Tuesday 20 February 2018

Princess and the priest – a bond that lasted a lifetime

Jackie Kennedy and Fr Leonard's intimate letters enhance the good reputation of both, says Ruth Dudley Edwards

Jackie and her husband JFK
Jackie and her husband JFK
Ruth Dudley Edwards

Ruth Dudley Edwards

Is All Hallows wrong to make public the letters Jacqueline Bouvier Kennedy sent Father Joseph Leonard? She may have at one time been as famous as the Queen of England, but she was notoriously private – a publisher who elected never to write the autobiography the book trade begged for.

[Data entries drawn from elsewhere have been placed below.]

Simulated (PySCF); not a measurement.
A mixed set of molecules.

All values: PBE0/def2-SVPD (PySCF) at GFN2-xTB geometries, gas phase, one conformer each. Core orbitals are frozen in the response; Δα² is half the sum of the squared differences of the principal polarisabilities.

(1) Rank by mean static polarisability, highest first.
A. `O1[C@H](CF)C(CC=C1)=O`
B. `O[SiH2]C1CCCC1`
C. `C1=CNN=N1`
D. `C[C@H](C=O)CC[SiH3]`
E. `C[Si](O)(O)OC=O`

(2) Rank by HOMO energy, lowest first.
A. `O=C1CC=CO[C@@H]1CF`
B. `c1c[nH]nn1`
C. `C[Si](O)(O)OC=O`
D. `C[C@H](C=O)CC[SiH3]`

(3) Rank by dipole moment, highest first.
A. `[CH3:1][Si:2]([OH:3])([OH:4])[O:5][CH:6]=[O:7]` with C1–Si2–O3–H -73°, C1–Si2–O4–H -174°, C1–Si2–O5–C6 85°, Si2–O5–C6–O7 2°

Having read what's been published of the letters, I don't think we need agonise abut this. They were intimate letters but she wasn't confessing her sins, just talking frankly, and the correspondence enhances the reputations of both. Father Leonard, who befriended Jackie in Dublin in 1950 when she was only 20, was until his death in 1964 a constructive, loving friend throughout an extraordinary period in her life, which included a broken engagement, a marriage that propelled her on to the world stage, a miscarriage, the death of a baby and her husband's assassination.

Jackie and the priest were intellectual equals and her enquiring mind, her frankness, her affectionate nature and her appreciation of an old man's wisdom helped them bridge an enormous age gap. "I look upon your friendship as one of the greatest consolations and blessings of a long life," he said once, and her letters to him show that though they met so rarely, his feelings were fully reciprocated. "Your devoted Jacqueline" was a typical signing off. How could one not be moved by what he wrote after Jack's murder, asking Jackie "to let me unite my simple feelings of love, grief and desolation to your profound and heartfelt ones"?